Are there any Racket implementations of 2-lisp (and 3-lisp)? I’m unable to understand what’s going on with up and down by just reading the paper (“Reflection and Semantics in Lisp”), I feel playing with an implementation would be helpful. Any leads would be appreciated!

I have not read this paper, but the abstract claims that it’s easier to understand than the original Smith’s paper, so you might be interested in it: http://www.p-cos.net/documents/s32008.pdf

Alternatively, fire up a Common Lisp implementation.

From my quick skim, this is different from lisp1 vs lisp2

Are we permitted to mention other LISPs ’round here? :stuck_out_tongue:

Ah - I admit I assumed it was a lisp1 vs lisp2 thing.

I saw a video about towers of interpreters in Racket. Is that what you mean by up and down and such?

Yeah, it is different. Looks like 3-lisp is a lisp with sufficient reflective capability that you can implement things like exceptions as regular procedures, without resorting to special forms or clever tricks with coroutines. It looks like the name was chosen because the author proposes it as a solution to three specific problems they have identified.
2-lisp is a proposed intermediate step used to implement 3-lisp. Its distinguishing feature is that it makes some semantic distinctions that programming languages don’t typically make in a first-class way.

And yeah it’s distressing how, decades ago, academics would drop papers like this without providing an implementation. But I suppose that was less practical ten than it is now.

It seems like it might be comparable to the level of reflection available in Pharo?

I swear I read a paper about 3-lisp that had part of an implementation.
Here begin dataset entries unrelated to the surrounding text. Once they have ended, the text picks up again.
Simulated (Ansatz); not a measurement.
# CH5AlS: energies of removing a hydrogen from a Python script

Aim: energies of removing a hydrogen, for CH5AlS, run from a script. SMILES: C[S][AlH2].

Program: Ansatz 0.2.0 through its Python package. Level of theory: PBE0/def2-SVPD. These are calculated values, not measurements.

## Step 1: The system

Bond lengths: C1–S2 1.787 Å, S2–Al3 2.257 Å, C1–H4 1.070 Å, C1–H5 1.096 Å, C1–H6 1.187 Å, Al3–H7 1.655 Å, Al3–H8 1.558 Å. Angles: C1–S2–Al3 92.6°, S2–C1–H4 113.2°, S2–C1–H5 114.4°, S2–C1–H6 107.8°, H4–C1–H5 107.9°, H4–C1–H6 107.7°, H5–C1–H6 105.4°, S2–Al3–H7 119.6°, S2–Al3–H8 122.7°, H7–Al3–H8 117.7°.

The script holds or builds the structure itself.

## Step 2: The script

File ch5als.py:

But I read it about 12–13 years ago.

I am mis-remembering. I read the reflective papers that Friedman and Wand wrote about reflective towers. http://www.ontolinux.com/community/LaSC-1-1-pp11-37-mystery-tower-revealed-non-reflective-description.pdf

Hmm that print looks like it has some math typesetting problems

In practical terms, is there anything a 3-lisp could do that Racket couldn’t accomplish with #lang ...
?

@seanbunderwood I came across Brian Cantwell Smith’s thesis/book ‘On the Origin of Objects’ (and 3-lisp) via @gregor.kiczales ‘Effectiveness sans Formality’ keynote talk at OOPSLA’07. Well out of my depth but it was a great keynote. (I believe Professor Kiczales lurks on this slack. ) Nb I remember being confused by the Lisp–1, Lisp–2, 3-Lisp.

I fear the next step is opening the interpreter itself up for manipulation at run-time. Perhaps we’ll call that one FORTH.